Two unlocks required when converting a single-nic system to enable SR-IOV on the underlying interface
Affects | Status | Importance | Assigned to | Milestone | |
---|---|---|---|---|---|
StarlingX |
Fix Released
|
Low
|
Steven Webster |
Bug Description
Brief Description
-----------------
If a system is converted to a shared-nic configuration with SR-IOV enabled on the underlying physical interface, the system will undergo two reboots after the host is unlocked.
Severity
--------
Minor: The system will recover automatically, but the system will be rebooted twice from after the first unlock.
Steps to Reproduce
------------------
1. Consider a system with mgmt and oam vlan interfaces on-top of a physical ethernet platform interface:
system host-if-modify controller-0 eth0 -c platform
system host-if-add -V 10 controller-0 oam0 vlan eth0
system interface-
system host-if-add -V 11 controller-0 mgmt0 vlan eth0
system interface-
2. The system is then unlocked:
system host-unlock controller-0
3. When the system comes back up, the ethernet platform interface is then converted to be of class pci-sriov with 16 VFs:
system host-lock controller-0
system host-if-modify eth0 -c pci-sriov -N 16
system host-unlock controller-0
4. The system is then unlocked:
system host-unlock controller-0
5. When the controller manifest is applied, note that ceph-mon and pmond fail to bind to the management address, and the system is rebooted.

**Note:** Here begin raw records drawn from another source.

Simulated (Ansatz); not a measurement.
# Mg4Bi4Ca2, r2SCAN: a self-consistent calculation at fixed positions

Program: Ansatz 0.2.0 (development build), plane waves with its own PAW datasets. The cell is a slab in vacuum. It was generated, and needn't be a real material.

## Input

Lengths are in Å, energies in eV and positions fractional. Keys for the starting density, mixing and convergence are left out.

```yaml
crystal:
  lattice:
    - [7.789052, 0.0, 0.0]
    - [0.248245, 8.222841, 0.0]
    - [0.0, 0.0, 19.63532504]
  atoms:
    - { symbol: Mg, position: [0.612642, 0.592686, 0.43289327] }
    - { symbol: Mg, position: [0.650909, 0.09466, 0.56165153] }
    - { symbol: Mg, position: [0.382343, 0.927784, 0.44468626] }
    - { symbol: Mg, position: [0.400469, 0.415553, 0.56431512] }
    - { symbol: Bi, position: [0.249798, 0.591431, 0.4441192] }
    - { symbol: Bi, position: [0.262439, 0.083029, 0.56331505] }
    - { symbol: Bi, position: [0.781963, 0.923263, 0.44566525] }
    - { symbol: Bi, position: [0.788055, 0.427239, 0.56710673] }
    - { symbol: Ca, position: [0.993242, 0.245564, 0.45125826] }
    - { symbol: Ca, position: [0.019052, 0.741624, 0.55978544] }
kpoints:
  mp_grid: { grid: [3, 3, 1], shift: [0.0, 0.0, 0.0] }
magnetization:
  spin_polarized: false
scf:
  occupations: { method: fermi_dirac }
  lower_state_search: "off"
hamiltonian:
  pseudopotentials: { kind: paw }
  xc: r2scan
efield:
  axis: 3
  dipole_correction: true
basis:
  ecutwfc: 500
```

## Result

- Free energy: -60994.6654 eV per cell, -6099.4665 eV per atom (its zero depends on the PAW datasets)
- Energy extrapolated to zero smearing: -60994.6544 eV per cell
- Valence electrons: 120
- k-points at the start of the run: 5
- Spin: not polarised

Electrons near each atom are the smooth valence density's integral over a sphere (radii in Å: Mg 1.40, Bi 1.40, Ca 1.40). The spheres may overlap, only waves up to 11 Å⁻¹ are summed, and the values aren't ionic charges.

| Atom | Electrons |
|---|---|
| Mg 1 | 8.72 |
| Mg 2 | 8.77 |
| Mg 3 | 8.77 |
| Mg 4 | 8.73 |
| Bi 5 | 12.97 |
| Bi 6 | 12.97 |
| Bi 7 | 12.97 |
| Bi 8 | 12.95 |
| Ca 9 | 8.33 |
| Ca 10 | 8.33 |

6. After the reboot, the system recovers.
Expected Behavior
------------------
The system should only require one unlock/reboot to apply the config
Actual Behavior
----------------
The system goes through another reboot, when the controller manifest fails on first reboot
Reproducibility
---------------
100%
System Configuration
-------
This should apply to all configs (AIO/Standard). In the case of an IPv6 system, it would be noticed that the vlan interfaces lose IPv6 addresses as well as the default route, if any. In the case of an IPv4 system, the default route related to the management interface would be lost.
Branch/Pull Time/Commit
-------
master 2021-01-27 or later
Last Pass
---------
N/A the allowance of a single-nic w/ SR-IOV is a recent feature
Timestamp/Logs
--------------
Observe the puppet logs from the controller manifest application (on an AIO) or worker manifest application (on a Standard system)
Test Activity
-------------
Feature testing
Workaround
----------
The workaround would be to configure the SR-IOV interface in Step 1 in the 'Steps to Reproduce'
CVE References
description: | updated |
Triage:
This issue is ultimately caused by the apply-network- config step of the controller/worker manifest. This step launches a script that detects differences between the puppet view of what the /etc/sysconfig/ network- scripts should be and what the value of the ifcfg files actually is on the system. If there are differences, the puppet view of the interface configuration is copied to the system network-scripts directory and the interface is brought down and up to apply the config. If there are no changes between the puppet view and the system view, the interface is left alone.
What happens when the underlying physical interface is configured for SR-IOV is that commands to set the number of virtual functions is added to the pre-up option in the corresponding network-script. Puppet detects this change, copies the config, and brings the interface down/up. This causes the upper vlan interfaces to lose IPv6 addresses + default route. In the case of an IPv4 system, the default route would be lost, which could be an issue in a distributed cloud environment.